Long time ago, but it seems like yesterday. I landed at Fort Indiantown Gap, PA with two sets of clothes, and an uncertain future. I saw an ad looking for a bi-lingual interpreter, only that it was a volunteer position.
Oh well, those unaccompanied refugee children needed help. So I signed up and signed on to work for free until the day I left camp for campus.
Those non A/C summer months went by so quickly. What do you expect from an almost abandoned Army barrack? I rotated among the 5 child- welfare workers in the office. When it’s their turn and their case (conducting a foster care placement interview) I was right in the middle.
The case workers chipped in for my birthday ( my first cake and college dictionary at the age of 19).
Here are excerpt from Steve Roth, Counselor III, Childlike and Abuse Registry of Bureau of Child Welfare, Annville, PA 17003
” his (mine) hours to say the least, were long. His command of the English language, both written and oral, never failed even in situations, which proved confusing, fatiguing and frustrating (the usual tempo). Most importantly, is his ability to culturally interface. ”
Little did I know, the experience led me deeper into the jungle of cross-cultures and how to convey the essential message of peace to hostiles.
Many years later, while walking with a (white) seminary student in the thick of West Africa, I realized he was shaking. “I am so scared?” he confessed. No street lights, no paved streets. Just a dark village full of pot holes and smiling faces. One cannot get more “cross-cultural” (from M1-M3) than that.
I wish the best for those foster kids as much as I do for mine.

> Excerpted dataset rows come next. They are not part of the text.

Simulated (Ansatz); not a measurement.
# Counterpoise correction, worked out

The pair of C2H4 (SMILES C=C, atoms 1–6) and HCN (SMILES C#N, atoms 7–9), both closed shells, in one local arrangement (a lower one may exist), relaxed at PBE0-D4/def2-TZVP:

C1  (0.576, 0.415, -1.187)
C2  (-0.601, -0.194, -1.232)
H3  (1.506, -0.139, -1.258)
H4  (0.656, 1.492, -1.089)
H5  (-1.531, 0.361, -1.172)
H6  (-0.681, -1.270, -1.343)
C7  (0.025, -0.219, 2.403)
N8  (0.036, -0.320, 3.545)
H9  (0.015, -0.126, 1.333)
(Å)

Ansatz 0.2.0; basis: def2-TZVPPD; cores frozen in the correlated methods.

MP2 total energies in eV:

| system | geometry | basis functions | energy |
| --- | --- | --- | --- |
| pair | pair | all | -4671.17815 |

I wish the same for currently caged kids. 545 of them (latest report arrived at 666). They need help with language and culture. More so with human connection and the assurance that out in the cold, someone still cares.
Kids need parents, not politicizing, postering and policies. Amidst all the class and cast division. Amidst all the barriers without bridges and steel walls without warm embraces.
Kids need to be released.
They are not ones to find their way to “flow the Cuckoo’s nest” all on their own.